Cheryl B. Gill
Copywriter & Editor
Projects
Watermelon Board Media Kit
Challenge: Promote the incredible versatility of watermelon to consumers who mostly eat watermelon by the slice.
Research: Watermelon recipes can be easily incorporated into the popular Sunday food prep idea of chopping, packing up, and storing food for a week’s worth of meals.
Solution: Create a media kit featuring a family preparing multiple watermelon dishes, the inside of a “prepped” refrigerator, health benefits, and recipes.

BAMF Zine
Challenge: Introduce the surrounding community to an “all are welcome” comic bookstore/coffeehouse with a loyal, although niche, following.
Research: Customers repeatedly return because this is their third place, and they love the owners. Many non-comic fans, including a knitting circle, meet here weekly. The coffee and food just happen to be outstanding.
Solution: Mail/hand out an alternative piece (zine printed on newsprint) that promotes the humble owners, shows off the café drinks and food offerings, and highlights a few of their audiences and events.

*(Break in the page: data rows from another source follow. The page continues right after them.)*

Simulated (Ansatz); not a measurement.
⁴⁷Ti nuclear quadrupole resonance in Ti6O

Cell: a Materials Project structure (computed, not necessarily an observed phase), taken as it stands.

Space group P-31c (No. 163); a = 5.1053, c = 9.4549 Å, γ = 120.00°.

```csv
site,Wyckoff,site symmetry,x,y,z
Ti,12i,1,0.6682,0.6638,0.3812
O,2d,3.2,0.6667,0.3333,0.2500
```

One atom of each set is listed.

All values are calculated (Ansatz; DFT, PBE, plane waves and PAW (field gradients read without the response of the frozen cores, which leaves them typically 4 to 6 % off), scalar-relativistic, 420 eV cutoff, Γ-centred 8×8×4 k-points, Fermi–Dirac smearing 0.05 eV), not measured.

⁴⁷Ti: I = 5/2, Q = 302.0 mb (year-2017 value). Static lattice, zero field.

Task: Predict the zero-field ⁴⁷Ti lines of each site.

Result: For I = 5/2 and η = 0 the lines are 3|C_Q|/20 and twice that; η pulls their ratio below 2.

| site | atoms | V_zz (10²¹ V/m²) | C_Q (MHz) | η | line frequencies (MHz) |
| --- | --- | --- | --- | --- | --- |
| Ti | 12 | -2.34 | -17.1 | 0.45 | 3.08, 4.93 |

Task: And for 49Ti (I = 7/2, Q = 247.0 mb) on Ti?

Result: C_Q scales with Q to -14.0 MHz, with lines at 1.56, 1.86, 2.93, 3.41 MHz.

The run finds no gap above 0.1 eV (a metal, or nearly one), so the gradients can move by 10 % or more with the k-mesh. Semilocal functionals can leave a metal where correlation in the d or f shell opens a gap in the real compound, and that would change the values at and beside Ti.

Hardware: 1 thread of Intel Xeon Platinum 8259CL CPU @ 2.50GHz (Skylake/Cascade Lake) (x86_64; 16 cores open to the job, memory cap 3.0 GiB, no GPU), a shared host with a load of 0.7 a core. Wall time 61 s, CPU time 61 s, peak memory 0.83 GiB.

Doug Scaletta Photographer
Email Campaign
Challenge: Garner the attention of architects, interior designers, and interior decorators for a well-established photographer interested in shooting for these markets.
Research: Thanks to some of his hotel and lifestyle clients, Doug already has a collection of architecture and interiors photography. He simply needs to leverage this experience to officially break into these markets.
Solution: Directly reach busy architects, designers, and decorators already working with their go-to photographers, with a short and snappy and yet still attention-grabbing email campaign to show off a portfolio of real estate photography.

Scholastic Book Fairs Sales Brochure
Challenge: Convince elementary school principals that a book fair is more than a way to raise much-needed funds but a vehicle for boosting literacy by giving kids choice in what they read.
Research: Fairs perform better when chairpersons have the support of their principals, which in turn equals increased teacher and family participation. Children read more when their families are involved in their reading lives, they have choice in what to read, and their community rallies around literacy.
Solution: Create a brochure summarizing extensive literacy research that sales consultants could personally share with principals during scheduled meetings.

Viviana Venters Interior Design Website
Challenge: Officially launch an interior design business’s traditional and e-design services, while increasing its online presence and adding credibility.
Research: Viviana Venters’ Instagram account is gaining traction with a millennial market attracted to her minimalistic style, but she desires a more organized approach to collecting her follower’s design inquiries.
Solution: Build a website that not only reflects Viviana’s casual, attainable design but captures her laid-back personality with a carefree bio, concise explanation of services, and a contact hub for potential clients.

Coke or Pepsi? Series
Challenge: Create a companion book for a previously-released fashion journal for tween girls.
Research: Discovering that fashion-themed books have actually waned in popularity, the project takes a sharp turn. Considering our culture’s social media obsession, a micro social network in a book form is dreamed up.
Solution: A modern version of a slam book—a homemade book full of personality questions that girls used to pass around to each other—is created. Paired with a more teenage-looking cover and interior pages, it becomes the number one selling book at Book Fairs and is developed into an equally popular series.

Dude Diary Series
Challenge: Write a version of Coke or Pepsi?, the bestselling book for girls, that would appeal to tween boys.
Research: Most tween boys are not overly excited about reading and writing and parents and teachers struggle to engage them in these activities. Believing boys would not be as interested in “pass journals” as girls, we lean into the idea of a diary—a secret place for an individual.
Solution: Design a guided diary for boys full of questions about everyday life but also about silly, over-the-top scenarios and popular subjects such as superheroes, cryptids, aliens, and cars.